GOING back to Riebeek Kasteel after 18 months, most of those being lockdown, was a bittersweet experience. On the one hand, there are many places that have closed, or become other places; on the other, there are new and exciting things happening, particularly places to eat.
I’ve known Julien Debray for more years than I can remember, initially from Kasteelberg Country Inn & Bistro (which is still there). He’s now running his own brasserie, next door to the Royal Hotel (with which it is affiliated) and where the bottle store used to be. I still have a photo from a long-ago visit which ordered “Geen Stoepsittery/No Loitering”, to discourage booze customers from enjoying their tipple right there and then.

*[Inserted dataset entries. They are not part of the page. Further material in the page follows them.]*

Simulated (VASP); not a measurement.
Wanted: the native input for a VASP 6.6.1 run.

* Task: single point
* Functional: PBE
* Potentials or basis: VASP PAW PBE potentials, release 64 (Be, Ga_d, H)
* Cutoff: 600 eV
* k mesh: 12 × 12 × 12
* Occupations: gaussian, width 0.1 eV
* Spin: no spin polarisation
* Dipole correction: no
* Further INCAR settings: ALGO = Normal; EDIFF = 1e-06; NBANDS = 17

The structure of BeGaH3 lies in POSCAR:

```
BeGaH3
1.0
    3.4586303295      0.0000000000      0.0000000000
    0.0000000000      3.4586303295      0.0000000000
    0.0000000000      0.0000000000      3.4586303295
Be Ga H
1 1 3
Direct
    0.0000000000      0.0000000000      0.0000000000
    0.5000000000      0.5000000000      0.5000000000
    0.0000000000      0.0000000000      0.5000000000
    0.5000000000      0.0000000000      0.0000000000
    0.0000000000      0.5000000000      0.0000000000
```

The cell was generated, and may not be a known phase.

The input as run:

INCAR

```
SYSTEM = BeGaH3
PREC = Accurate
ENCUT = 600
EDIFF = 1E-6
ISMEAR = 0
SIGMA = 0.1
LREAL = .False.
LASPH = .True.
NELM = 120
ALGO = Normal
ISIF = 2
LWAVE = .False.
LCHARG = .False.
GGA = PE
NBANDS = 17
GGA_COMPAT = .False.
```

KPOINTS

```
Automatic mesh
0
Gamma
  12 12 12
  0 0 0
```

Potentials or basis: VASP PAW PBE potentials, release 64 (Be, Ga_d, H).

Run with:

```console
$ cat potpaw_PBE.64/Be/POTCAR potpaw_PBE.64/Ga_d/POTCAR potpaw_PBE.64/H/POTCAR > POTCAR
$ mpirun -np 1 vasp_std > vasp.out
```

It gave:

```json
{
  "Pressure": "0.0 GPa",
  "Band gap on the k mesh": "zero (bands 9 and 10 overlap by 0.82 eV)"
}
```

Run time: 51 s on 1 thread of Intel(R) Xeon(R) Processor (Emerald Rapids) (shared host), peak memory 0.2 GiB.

Julien told me he is very happy to be cooking his own food, in his own establishment, out of a teeny tiny kitchen. He sources local and organic produce, and can pretty much meet all tastes (unless you’re after melktert or a traditional English breakfast). “We are a French Brasserie after all,” says the Facebook page. “We also trace our produce back to its source so that we always know where, when and how it originated.” All you have to do is ask, and Julien or waiter Craig Kwenda will tell you.
I thought I’d go straight onto my main course of beef bavette – a cut you don’t see often on restaurant menus – but Julien had other ideas: a trio of cold prawns with aioli, and gravadlax filled the space with delicate, sophisticated and understated flavours. The bavette was served with ratatouille and chips. No wait, we should say pommes frites, right? Not French fries, quelle horreur!